POV-Ray : Newsgroups : povray.off-topic : A question about Java generics (not a flame) : Re: A question about Java generics (not a flame) Server Time
7 Sep 2024 23:24:22 EDT (-0400)
  Re: A question about Java generics (not a flame)  
From: Darren New
Date: 13 May 2008 14:28:15
Message: <4829ddbf$1@news.povray.org>
Warp wrote:
> Darren New <dne### [at] sanrrcom> wrote:
>>>   But it's compiled only once even if the same template function is used
>>> with a given type at several places in the program. (Without the export
>>> template mechanism the function would be compiled every time it's used.)
> 
>> Even if the places it's used are in different compilation units?
> 
>   Yes. The compiler couldn't compile the template function even if it wanted
> because it only has its declaration, not the implementation (which is in
> its own compilation unit).

Um, OK. That's not what the folks who implemented it in their compiler 
seemed to be saying.

>> As in, 
>> if I invoke the compiler 12 times with 12 instantiations of the same 
>> template in 12 different .cpp files, isn't that code going to have to 
>> get translated into object code 12 different times?
> 
>   We are talking about export templates here, not regular ones.

Right. That's why I'm asking. :-)

>   If the function is an export template, it will only be compiled once,
> not 12 times. (Well, naturally assuming all those 12 times use the same
> type with that template.)

Um, ok.

>   The environment doesn't change with export templates because they are
> in their own compilation units. The only environment is that compilation
> unit in question. They are basically no different from regular functions.
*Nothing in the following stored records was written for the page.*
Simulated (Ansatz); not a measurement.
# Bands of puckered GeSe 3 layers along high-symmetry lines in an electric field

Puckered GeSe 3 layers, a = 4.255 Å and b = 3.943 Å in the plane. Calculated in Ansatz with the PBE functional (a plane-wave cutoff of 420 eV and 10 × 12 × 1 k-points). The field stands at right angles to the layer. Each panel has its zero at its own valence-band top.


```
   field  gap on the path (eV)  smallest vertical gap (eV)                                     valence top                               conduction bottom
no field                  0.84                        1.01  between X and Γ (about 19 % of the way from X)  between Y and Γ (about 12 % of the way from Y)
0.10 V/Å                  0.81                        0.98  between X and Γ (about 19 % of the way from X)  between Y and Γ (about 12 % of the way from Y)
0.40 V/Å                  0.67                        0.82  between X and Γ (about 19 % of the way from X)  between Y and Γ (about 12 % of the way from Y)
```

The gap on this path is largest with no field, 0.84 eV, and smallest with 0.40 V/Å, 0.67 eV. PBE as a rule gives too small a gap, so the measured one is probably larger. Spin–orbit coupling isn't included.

But if in A.cpp I have xyz:MyTemplate<T> and in the body of MyTemplate 
it invokes T.x(i), isn't the code generated going to depend on the 
declarations of T.x that are available at the point I instantiate the 
template? If x is an overloaded function, doesn't it have to know all 
the overloaded functions in scope to pick the one most likely to be the 
one I meant by passing whatever type "i" is?

That seemed to be what the paper about the compiler was talking about.

-- 
   Darren New / San Diego, CA, USA (PST)
     "That's pretty. Where's that?"
          "It's the Age of Channelwood."
     "We should go there on vacation some time."